Camera spec

[antithing]

Hi again, not an issue, just a question... I am going to update my stereo camera setup to run your system live. Is 640 x 480 enough? Or would you recommend a higher resolution?

Global shutter, 120 fps...

Thanks again for your code!

[Beewe]

No this resolution should be fine, in all my tests I use exactly this resolution, but I have no experience in stereo camera setup / stereo SLAM. Note: With increasing resolution the tracking process needs more time per frame, so unless you have a very powerfull computer I would suggest not to increase the resolution, as the amount of tracked frames per second is more important in most cases (especially in a live system). You're welcome!

[antithing]

Great, thank you!

On Mon, Feb 1, 2016 at 2:57 PM, Benjamin notifications@github.com wrote:

No this resolution should be fine, all my tests I do use exactly this resolution, but I have no experience in stereo camera setup / stereo SLAM. Note: With increasing resolution the tracking process needs more time per frame, so unless you have a very powerfull computer I would suggest not to increase the resolution, as the amount of tracked frames per second is more important in most cases (especially in a live system). You're welcome!

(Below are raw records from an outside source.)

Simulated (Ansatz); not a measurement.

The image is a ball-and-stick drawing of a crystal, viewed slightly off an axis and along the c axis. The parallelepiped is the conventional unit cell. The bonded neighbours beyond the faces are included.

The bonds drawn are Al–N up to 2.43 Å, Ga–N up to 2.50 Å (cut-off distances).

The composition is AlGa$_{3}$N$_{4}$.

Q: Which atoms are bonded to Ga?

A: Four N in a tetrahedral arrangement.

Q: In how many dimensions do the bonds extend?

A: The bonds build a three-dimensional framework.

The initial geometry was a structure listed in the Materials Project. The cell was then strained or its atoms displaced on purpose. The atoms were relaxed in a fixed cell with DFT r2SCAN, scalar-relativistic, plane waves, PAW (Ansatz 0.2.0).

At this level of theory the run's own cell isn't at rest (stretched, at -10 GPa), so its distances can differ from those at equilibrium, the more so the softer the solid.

— Reply to this email directly or view it on GitHub https://github.com/Beewe/ORB_SLAM2_Windows/issues/1#issuecomment-178003713 .

[Beewe]

Much easier ;) the Tracking-Method already returns the camera pose. so the only thing you need to add to your example is: cv::Mat cameraPose = SLAM.TrackMonocular(im,tframe);

[Beewe]

The camera pose you get is indeed not in world coordinates, you will need the inverse. So you basically get [R T;0 1] and the inverse would be [R^t -R^t*T;0 1]. Have a deeper look at the code, in MapDrawer::GetCurrentOpenGLCameraMatrix() you'll find everything you need. Since there is no measurement about absolute scale and no information about the real world, it's common to set the first camera pose to the origin of the world. All further poses are then estimated relative to this first pose.

[Beewe]

Camera.bf divided by Camera.fx results in the baseline in meters. So 386.1448/718.856 = 0.5372m.

[Beewe]

Yes it sounds like some image conversion problem, but i guess there is no ways getting around debugging the code and look for the line number where the crash occurs.

[meiroo]

hi, Beewe. First thank you for your code. May I ask some questions also about the camera pose ?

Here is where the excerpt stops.